A majority of MEPs called for, during a debate in Strasbourg on Tuesday 4 October, the swift adoption of the proposal to impose financial sanctions on Hungary under the ‘Rule of law’ regulation.
Budapest has presented 17 measures to avoid the proposal submitted to the EU Council aimed at depriving the country of €7.5 billion of EU funding under the cohesion policy (see EUROPE 13024/9).
However, according to several MEPs, the Hungarian measures may not be sufficient to address the problems of Rule of law breaches and the measures proposed by the Commission are not strong enough (see other news). Several of them referred in particular to the lack of independence of judges, which they regretted was not addressed in this procedure.
The EU Council is examining the text. Mikuláš Bek, the Czech Minister for European Affairs and President-in-Office of the EU Council, said that “the EU Council’s preparatory bodies are carefully examining the proposal, both in terms of process and substance”.
He confirmed that the Committee of Permanent Representatives of the Member States to the EU (Coreper) will discuss the procedure on Wednesday 5 October and the extension of the deadline for the Council of the EU to decide by qualified majority on the measures proposed by the Commission by two months, until 19 December 2022.
“All elements are being carefully analysed by the Member States, including the measures proposed by Hungary to remedy the current situation”, Mr Bek emphasised. We will have to be careful how we deal with these issues, warned the Czech minister. He stressed the essential role of the Commission as guardian of the Treaties. The EU Council is counting on the Commission to “carry out a very detailed analysis of the situation so that the decision that will be taken will be based on concrete criteria”, the Czech minister said. The EU Council will respect the deadlines set out in the regulation and act swiftly, promised Mr Bek.
A number of key corrective measures should be implemented by 19 November 2022, said the Commissioner for Budget, Johannes Hahn. “Hungary has committed to fully inform the Commission about the implementation of the remedies, but 19 November is also included in the timetable published in our proposal. At that time, we will assess the situation again”, said the Commissioner.
For Petri Sarvamaa (EPP, Finnish), an “historic responsibility” rests on the shoulders of the EU Council and the Commission. No one wants to see a country’s EU funds cut, admitted Mr Sarvamaa, but the rapporteur said the foundations of the EU should be preserved.

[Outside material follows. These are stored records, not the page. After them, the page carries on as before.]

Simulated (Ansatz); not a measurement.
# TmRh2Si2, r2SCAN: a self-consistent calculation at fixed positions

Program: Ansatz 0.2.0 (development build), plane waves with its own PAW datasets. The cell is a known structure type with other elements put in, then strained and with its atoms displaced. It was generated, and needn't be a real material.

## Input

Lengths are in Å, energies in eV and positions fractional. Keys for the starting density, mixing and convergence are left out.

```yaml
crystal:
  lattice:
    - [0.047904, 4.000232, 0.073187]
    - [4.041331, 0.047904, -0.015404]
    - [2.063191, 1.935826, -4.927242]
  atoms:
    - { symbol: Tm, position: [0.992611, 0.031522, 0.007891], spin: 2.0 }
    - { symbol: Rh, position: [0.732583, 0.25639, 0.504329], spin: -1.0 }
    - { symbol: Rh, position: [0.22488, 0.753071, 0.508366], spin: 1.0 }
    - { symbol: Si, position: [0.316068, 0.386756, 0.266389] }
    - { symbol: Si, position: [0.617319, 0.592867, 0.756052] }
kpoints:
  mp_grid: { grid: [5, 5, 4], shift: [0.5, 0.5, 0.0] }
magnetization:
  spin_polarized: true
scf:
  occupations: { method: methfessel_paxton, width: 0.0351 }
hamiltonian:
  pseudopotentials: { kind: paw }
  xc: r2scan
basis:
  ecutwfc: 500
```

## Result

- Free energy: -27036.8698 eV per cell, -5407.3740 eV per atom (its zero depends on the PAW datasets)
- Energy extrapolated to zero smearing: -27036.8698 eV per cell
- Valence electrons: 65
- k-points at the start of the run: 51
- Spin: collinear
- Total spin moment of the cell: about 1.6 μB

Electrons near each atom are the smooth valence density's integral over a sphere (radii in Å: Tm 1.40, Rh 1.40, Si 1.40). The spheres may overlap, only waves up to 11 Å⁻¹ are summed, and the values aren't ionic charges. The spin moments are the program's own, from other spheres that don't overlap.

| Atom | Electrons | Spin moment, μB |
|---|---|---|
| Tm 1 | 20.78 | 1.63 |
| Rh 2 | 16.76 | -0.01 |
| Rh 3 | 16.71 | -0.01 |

Eider Gardiazabal Rubial (S&D, Spanish) said it was time to act, “because we have evidence” of breaches of the Rule of law in Poland. “The EU Council must adopt the proposed measures”, she insisted.
The Commission is called upon to be tougher. Sophia in ‘t Veld (Renew Europe, Dutch) claims that the Commission’s proposal does not go far enough and that there are “too many” clauses to circumvent sanctions.
“You have dismantled the regulation”, said Daniel Freund (Greens/EFA, German) to the Commission. €7.5 billion represents only 15% of the EU funds received by Hungary. Mr Freund thinks that the Commission will unfortunately “adopt the procedure in December”. For Malin Björk (The Left, Swedish), the measures promised by Hungary are not enough.
A different voice. Nicolaus Fest (ID, German) said, “You can’t blame Hungary for much”. According to him, it is only conservative governments that incur the wrath of the Commission. “The population has had enough of this European interference”, concluded Mr Fest.
Jadwiga Wiśniewska (ECR, Poland) also railed against the procedure launched and Balázs Hidvéghi (NI, Hungarian) spoke of a “shameful attitude” from the European side.